Though it is perhaps, cliché, it is impossible (at least for me) to think about women working on river and waters without acknowledging Carson’s work. Her approach to environmentalism, science, love and observation is lucid, lyrical, detailed and unflinching.
And Carson’s work is, of course, gravely under threat and along with it, the health of the rivers we rely on for sustenance and sanity.
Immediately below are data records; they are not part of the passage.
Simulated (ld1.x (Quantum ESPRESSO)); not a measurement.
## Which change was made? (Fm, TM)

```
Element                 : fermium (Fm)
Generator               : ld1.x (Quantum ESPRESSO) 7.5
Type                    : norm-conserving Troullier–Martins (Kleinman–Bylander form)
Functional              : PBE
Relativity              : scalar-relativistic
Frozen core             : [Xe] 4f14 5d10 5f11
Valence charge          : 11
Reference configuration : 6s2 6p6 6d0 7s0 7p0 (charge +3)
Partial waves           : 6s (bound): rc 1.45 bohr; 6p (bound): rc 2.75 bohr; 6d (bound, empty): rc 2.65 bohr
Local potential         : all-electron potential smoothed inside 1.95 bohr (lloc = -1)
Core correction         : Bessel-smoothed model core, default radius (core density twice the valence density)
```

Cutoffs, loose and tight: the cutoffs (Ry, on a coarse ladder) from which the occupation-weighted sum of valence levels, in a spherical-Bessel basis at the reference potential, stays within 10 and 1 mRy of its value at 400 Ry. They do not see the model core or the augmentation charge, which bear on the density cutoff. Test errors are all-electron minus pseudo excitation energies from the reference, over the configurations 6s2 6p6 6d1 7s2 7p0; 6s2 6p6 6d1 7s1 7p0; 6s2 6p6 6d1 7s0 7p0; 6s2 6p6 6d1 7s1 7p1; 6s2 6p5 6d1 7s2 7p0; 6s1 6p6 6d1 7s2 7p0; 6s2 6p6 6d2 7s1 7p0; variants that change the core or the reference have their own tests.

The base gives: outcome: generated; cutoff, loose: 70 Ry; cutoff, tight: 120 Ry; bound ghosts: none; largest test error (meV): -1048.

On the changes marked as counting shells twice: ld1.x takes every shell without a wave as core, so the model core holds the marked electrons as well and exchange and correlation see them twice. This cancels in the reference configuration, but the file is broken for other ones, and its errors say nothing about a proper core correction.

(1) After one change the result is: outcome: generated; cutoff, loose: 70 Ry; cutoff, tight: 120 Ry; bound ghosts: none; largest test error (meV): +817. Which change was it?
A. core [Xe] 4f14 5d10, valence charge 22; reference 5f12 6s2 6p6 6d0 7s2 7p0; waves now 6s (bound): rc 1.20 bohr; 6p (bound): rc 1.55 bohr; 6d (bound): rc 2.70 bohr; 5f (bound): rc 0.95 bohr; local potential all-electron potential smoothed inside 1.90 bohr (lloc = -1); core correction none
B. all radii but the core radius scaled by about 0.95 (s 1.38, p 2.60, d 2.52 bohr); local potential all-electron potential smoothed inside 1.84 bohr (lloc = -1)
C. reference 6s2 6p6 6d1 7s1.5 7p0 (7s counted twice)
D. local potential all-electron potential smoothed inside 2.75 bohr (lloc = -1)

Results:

“The most alarming of all man’s assaults upon the environment is the contamination of air, earth, rivers, and sea with dangerous and even lethal materials” – Rachel Carson
READ: Silent Spring
Learn more about threats to the Clean Water Act and its definition of Waters of the United States (WOTUS)
ANN ZWINGER (1925-2014)
Not unlike Carson, Zwinger believed that to witness a place – to come to know it in some way – was to love it, and that if you could see the intricate, interconnected, miraculous way rivers and their ecosystem work, you would want to protect them. A student of art history, Zwinger authored more than 20 books on natural history, most focused on the West. Her words were often accompanied by her illustrations. In her 1972 book, Run, River, Run, for which Zwinger was awarded the 1976 John Burroughs Award for Nature Writing, Zwinger instills a conservation ethos simply by documenting what was lost when the Flaming Gorge Dam strangled the Green River’s flow.


ELLEN MELOY (1946-2004)
In many ways, Ellen Meloy carried on the tradition of observation. Meloy wrote from experience, which is to say, from the grit of the deserts and cool of the rivers she spent time observing and relishing and rendered what she witnessed on the page in a manner that often acted as an invitation. Her first book, Raven’s Exile: A Season on the Green River, is a compilation of eight years of observations from trips down the Green River and arguably a seminal text for anyone reliant on the Green for their lives, livelihoods or sanity. Through her observations and lyric passages, Meloy engaged a reader in something more like a relationship than a litany of facts, and through that relationship an ethos of conservation. Meloy also didn’t shy away from the devastation of writing about places lost and treated the loss like that of any relative.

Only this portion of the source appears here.